Venezuela terminates Gold Reserve’s rights at Brisas

In the last few months Venezuelan strongman Hugo Chavez has nationalized the assets of oilfield-services providers, announced plans to take over the hot-briquetted iron industry, and taken control of a pasta plant owned by U.S. foodmaker Cargill Inc.

This week the government dissolved Gold Reserve‘s (GRZ-T, GRZ-X) rights to part of the Brisas project in southeastern Venezuela, about 30 km from the border with Guyana. Brisas has proven and probable reserves of 10.2 million oz. gold and 1.4 billion lbs. copper.

“The Venezuelan government and the state mining companies already have near control over bauxite, coal, iron and nickel and with this they have added gold to that group,” Patrick Esteruelas, a Latin American analyst at Eurasia Group in New York, said in an interview.

“The government already announced last fall that the state mining company, CVG-Minerven, would recover and mine the giant Las Cristinas gold deposit and also hinted that Brisas would be next on the list.”

Canadian gold miner Crystallex International (KRY-T, KRY-X) and Gold Reserve have concessions to develop adjoining gold deposits. Crystallex had tried to move the Las Cristinas project into production since it acquired it in 2002 but failed to get the required environmental permits.

Esteruelas argues that the government wants to take over both deposits and develop them as a giant joint-venture project with Vancouver-based Rusoro Mining (RML-V, RMLFF-O), which is owned by the Russian Agapov family.

Rusoro “has been piggy-backing on Venezuela’s desire to reach out to U.S. diplomatic and economic rivals and tighten relations with Russia,” Esteruelas wrote in a research note late last year. “Rusoro has agreed to partner with the state to develop these projects as joint ventures, with the state paying nothing for its stakes, in order to protect itself against union worker demands and better navigate Venezuela’s complex and unpredictable regulatory structure.”

In late 2007 Rusoro purchased the Choco 10 gold mine from South Africa’s Goldfields (GFI-N) and in June 2008 picked up the Venezuelan operations of U.S.-based Hecla Mining (HL-N).

Esteruelas notes that Venezuela has been working on a new mining law since 2006 that will force all existing and prospective private investors to set up new joint ventures with the state “where the government will exercise full control while the companies do all of the heavy lifting.”

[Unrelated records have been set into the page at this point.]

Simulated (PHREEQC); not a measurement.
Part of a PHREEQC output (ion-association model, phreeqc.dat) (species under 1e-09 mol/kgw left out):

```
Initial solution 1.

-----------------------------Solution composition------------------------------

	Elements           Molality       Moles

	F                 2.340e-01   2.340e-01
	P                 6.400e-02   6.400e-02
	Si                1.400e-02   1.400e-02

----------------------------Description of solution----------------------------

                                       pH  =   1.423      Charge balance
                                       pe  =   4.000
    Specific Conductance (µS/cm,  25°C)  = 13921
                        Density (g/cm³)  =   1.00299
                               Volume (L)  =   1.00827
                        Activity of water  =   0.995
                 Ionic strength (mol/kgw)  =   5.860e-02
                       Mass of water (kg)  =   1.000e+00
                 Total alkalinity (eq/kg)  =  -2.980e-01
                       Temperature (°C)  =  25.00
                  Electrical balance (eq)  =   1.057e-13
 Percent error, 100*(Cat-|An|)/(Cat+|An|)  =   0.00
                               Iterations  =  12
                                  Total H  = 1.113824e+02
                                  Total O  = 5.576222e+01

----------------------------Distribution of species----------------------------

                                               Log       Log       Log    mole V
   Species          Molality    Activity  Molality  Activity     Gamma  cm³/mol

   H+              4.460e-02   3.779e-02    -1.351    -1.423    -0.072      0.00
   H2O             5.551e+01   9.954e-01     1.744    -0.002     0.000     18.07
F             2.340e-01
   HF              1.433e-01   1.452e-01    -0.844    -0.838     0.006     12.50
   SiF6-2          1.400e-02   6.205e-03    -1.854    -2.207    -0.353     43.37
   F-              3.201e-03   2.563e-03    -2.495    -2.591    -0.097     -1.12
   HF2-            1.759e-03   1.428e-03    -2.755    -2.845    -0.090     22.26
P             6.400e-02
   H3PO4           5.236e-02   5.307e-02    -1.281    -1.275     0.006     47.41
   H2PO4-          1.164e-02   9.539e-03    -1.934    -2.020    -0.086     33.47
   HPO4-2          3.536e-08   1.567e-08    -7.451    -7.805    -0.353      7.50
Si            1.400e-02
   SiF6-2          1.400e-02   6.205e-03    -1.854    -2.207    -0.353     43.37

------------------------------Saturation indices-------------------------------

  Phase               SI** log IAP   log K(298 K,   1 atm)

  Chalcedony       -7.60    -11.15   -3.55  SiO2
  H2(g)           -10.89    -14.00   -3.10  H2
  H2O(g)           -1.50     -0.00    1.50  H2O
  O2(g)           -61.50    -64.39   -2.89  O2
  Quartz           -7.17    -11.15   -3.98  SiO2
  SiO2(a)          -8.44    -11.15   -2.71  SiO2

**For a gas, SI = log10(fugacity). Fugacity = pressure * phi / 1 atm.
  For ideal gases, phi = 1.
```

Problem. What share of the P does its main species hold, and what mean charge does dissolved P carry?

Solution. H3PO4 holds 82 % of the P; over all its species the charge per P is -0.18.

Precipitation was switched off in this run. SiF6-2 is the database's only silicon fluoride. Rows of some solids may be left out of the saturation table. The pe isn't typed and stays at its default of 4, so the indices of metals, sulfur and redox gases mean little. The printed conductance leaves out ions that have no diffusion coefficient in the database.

The mining law was passed by the National Assembly in its first debate in June 2006, Esteruelas says, but has since “fallen off the legislative agenda” and awaits ratification by Congress. In the meantime, the government has not granted concessions and has reevaluated existing projects. The result: “Weakening private property rights have taken a toll on private mining participation, which has dwindled to next to nothing.”

Douglas Boulanger, Gold Reserve’s president, told The Northern Miner his first choice was to settle the dispute “amicably” but if that wasn’t possible he would “go through the arbitration route.”

The company expects to make a claim for in excess of US$5 billion representing the fair market value of its investment.

Boulanger added that companies are having “unbelievable problems” in Venezuela getting access to foreign currency needed to import supplies and said a new law on gold sales passed three weeks ago has made it even more difficult for gold producers. The new law allows the central bank to buy 60% of a gold company’s production in local currency. At today’s exchange rate that would be equivalent to about US$312 per oz. gold, he calculated.

“We’re not a producer but [if we were] …this law effectively would eliminate any profitability.”

Venezuela has also increased its VAT, Boulanger said, which is currently 12%. “The effect is that sellers are offering a 12%-15% discount off the international gold price,” he explained.

Before Gold Reserve acquired the Brisas property in 1992, the area had been worked on a small scale by local owners and also by illegal miners. Shallow pitting and hydraulic methods were used to mine the upper saprolite zone, and coarse gold was recovered by gravity concentration. Since then Gold Reserve has conducted a major exploration drilling program on the concession and defined a large gold-copper resource.

In Toronto, Gold Reserve shares closed down 5 apiece or 7.25% to close at 65.

The junior has a 52-week trading range of 29-$2.05 per share.

Apart from Rusoro, Anglo American (AAUK-Q, AAL-L) is one of the few foreign mining companies remaining in Venezuela. The company has a 91% interest in the Loma nickel deposit.